Plano Petitions For Nondisclosure Lawyer

In the state of Texas, you may be eligible for an order of nondisclosure. An order for nondisclosure forbids criminal justice agencies from publicly divulging any criminal history record information related to a specific offense. Texas law permits an individual to petition the court for an order of nondisclosure. The individual must have successfully completed the requisite deferred adjudication community supervision in order to be eligible for an order of nondisclosure. Learn more by contacting our Plano criminal lawyer at the Wilder Law Firm.

Even if granted an order for nondisclosure, certain criminal record information is excepted from the required disclosure under the Public Information Act. According to state law, criminal justice agencies are allowed to release criminal history information subject to an order of nondisclosure to other authorized criminal justice agencies, any authorized noncriminal justice agencies, and to the individual that is the object of the order of nondisclosure.


Under Texas law, an individual must wait the requisite period before submitting a petition for nondisclosure. Generally, all felonies require a wait time of 5 years from the date of the discharge and dismissal. The majority of misdemeanors require a 2-year wait time from the date of the discharge and dismissal.

Once the appropriate wait time has concluded, the applicant may file a petition for nondisclosure. The petition must be filed in the same court that originally heard the case and should include the original criminal case number.
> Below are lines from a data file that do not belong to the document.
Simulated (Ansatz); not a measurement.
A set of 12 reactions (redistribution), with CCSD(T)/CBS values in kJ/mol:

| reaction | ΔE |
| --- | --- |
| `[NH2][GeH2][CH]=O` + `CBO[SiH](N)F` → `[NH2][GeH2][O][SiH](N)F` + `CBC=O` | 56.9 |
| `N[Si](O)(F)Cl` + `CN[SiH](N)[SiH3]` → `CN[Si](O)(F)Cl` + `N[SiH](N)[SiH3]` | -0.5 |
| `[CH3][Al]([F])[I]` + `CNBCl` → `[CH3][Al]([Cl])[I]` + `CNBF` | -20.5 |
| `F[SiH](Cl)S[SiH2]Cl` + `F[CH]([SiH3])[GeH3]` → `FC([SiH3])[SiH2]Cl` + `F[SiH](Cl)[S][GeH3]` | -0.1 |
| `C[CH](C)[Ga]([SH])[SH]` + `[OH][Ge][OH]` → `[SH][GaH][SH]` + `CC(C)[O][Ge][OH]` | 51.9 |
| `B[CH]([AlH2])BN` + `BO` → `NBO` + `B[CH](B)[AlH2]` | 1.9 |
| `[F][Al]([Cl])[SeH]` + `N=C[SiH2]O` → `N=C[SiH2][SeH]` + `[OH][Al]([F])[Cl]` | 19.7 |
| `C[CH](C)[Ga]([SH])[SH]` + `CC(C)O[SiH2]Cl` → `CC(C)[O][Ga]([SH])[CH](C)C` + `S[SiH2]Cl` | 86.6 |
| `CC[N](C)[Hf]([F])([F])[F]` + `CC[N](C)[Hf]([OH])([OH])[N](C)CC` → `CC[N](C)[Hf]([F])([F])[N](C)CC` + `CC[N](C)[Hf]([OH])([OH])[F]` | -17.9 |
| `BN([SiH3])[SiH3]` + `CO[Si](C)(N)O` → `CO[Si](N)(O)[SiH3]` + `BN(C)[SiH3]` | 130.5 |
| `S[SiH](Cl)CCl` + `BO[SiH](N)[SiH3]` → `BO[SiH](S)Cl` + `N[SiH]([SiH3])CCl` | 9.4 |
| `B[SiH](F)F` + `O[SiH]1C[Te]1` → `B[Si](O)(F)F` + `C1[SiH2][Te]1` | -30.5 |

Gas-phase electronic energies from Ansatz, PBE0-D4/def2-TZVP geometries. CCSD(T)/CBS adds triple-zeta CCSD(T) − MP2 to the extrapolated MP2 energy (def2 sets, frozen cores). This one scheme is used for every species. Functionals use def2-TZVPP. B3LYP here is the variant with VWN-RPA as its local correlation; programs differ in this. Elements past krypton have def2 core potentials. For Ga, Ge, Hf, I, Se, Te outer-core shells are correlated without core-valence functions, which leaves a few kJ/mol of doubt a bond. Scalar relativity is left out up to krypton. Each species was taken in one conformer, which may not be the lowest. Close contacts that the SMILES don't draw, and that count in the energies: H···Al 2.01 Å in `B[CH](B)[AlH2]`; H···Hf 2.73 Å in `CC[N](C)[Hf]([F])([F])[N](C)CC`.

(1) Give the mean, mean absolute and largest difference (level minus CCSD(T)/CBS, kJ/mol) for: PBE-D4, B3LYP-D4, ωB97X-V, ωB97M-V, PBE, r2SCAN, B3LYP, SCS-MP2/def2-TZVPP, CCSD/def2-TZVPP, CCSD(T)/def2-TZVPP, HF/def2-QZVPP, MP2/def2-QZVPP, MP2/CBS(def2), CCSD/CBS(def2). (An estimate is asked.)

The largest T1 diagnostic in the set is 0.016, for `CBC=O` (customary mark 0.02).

When completing the form, applicants are required to provide the following information:

  • The original court and case number related to the offense at issue
  • The date of the original plea of guilty or no contest
  • The type of offense at issue
  • The date at which the court dismissed the proceedings and discharged the defendant from deferred adjudication community supervision

Typically, the original court will consider the petition within fourteen days after the petition was filed. If the applicant misses this scheduled hearing date, the petition will most likely be dismissed and the applicant will not be provided relief.


Before your nondisclosure can take place, you will first need to attend your hearing.

At the hearing, applicants are required to speak to the following evidence and elements at issue:

  • Whether the applicant entered a plea of no contest or a plea of guilty to the offense
  • Whether the court placed the applicant on deferred adjudication community supervision
  • Whether the court dismissed the proceedings in the case and discharged the applicant from any deferred adjudication community supervision
  • Whether the applicant is otherwise disqualified based on any other state law
  • Whether the applicant provided the petition for nondisclosure in a timely fashion
  • Whether the granting of the order is in the best interest of justice

After the court hears the evidence at the hearing, it will make the decision to either grant the order or deny the petition.

If the order is granted, the court will send the order to the Department of Public Safety (DPS). DPS will then notify the appropriate law enforcement agencies, jails, courts, attorneys, and any other party that is believed to have a record of the offense that has been granted the order of nondisclosure.